True Story: I’ve worn a Dickie. As in a Dickie Turtleneck… Yep.
My Mom gave us everything we needed, but not everything we wanted. Which, I suppose is what most of us try to do.
Whatever brand everyone was wearing, she would buy us the off-brand. I suppose I am thankful for this today, as I am currently not materialistic or a clothes-hound. If win the Lotto tomorrow we’ll re-evaluate that statement
However, this could be a little embarrassing during the teenage years when having everything your friends did,was like the most important thing in the WORLD, you know? Ye-ah… Like, ev-ah…
I don’t know if you remember, but somewhere around 1987, leather bomber jackets were in style. At least in small town Alabama, they were.
All my friends had one and I wanted one too. Mom took me to Wal-Mart to look at some pleather bullshit. I was like, “Mom, it has to be a REAL leather jacket, GOSH”!
Mom: I’m not paying $200 for a leather jacket.
True Story: One of my Mom’s famous lines is, “I’m not buying you another stitch’!
I’ve heard it like 5 trillion times. Never gets old, hmm.
So, after begging for a leather jacket for what I think is a reasonable amount of time (6 months), I am expecting to get one for Christmas. I am just sure of it!
I am also picking up on little hints from My mom in the weeks leading up to Christmas that Santa might be skinning a cow at that time. (My intuition was not very strong then).
True Story: I like surprises… Good ones.
True Side Note: I hate surprise drop-in visits. Do you?
I’m always naked or … naked. Call first people.
The reason I bring up surprises is I really like to open any and all gifts that are given to me WITHOUT knowing what is inside of them prior to the opening.
I like everyone to be real quiet, and watch me open my gift. I’m very good at being the guest of honor at my own baby shower or birthday party.

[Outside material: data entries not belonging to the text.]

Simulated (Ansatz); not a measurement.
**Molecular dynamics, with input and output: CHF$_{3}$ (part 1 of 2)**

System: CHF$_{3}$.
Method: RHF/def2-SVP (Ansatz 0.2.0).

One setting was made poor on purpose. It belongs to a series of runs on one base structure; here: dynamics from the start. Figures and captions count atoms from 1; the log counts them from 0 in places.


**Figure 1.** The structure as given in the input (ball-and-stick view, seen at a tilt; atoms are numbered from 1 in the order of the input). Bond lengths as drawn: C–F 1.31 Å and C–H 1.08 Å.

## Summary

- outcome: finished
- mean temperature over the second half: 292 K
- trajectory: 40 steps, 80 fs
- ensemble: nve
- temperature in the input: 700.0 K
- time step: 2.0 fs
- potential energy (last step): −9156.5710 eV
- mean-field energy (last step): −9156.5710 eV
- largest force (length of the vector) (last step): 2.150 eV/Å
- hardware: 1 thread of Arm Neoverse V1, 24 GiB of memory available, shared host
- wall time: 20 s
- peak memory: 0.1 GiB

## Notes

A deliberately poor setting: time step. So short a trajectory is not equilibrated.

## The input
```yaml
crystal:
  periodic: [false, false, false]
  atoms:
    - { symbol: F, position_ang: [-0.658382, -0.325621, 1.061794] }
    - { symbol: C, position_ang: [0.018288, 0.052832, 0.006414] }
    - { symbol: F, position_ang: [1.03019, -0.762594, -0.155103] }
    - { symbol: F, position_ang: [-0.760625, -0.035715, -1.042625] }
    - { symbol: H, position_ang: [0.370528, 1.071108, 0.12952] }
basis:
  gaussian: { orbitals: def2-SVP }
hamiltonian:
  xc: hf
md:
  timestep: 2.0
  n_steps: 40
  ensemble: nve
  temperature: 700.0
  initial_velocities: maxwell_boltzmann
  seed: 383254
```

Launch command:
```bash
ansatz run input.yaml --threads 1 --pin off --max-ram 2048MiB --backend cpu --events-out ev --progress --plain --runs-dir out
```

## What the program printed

Well, this particular Christmas Season, I let a friend convince me that it was cool to open your gifts late at night while your parents were sleeping, see what you were getting, then wrap them back just as they were. She was REALLY good at it. Me? Not so much. Not too crafty.
So, one night, about a week before Christmas, circa. 1987, my friends, A & P, were spending the night. I told them how this girl had taught me how to open the gifts up. The 3 of us decided we should check out my goodies.
We picked out the large “clothing” box that HAD to be my leather jacket. It was the only one that fit the bill.
We gingerly peel the tape back and slide the paper off. I start to get excited and look around to make sure no adult is coming.
How will I disguise my knowing excitement Christmas morning when I already know what’s coming??? OOHHH!
We lift the white lid off the box…
A gorgeous, worn, brown leather KICK ASS bomber jacket…
No. 12 stacked Dickies in a multitude of colors and a black paten, leather clock purse.
True Story: Curiosity embarrassed the S _ _ T out of the stupid cat.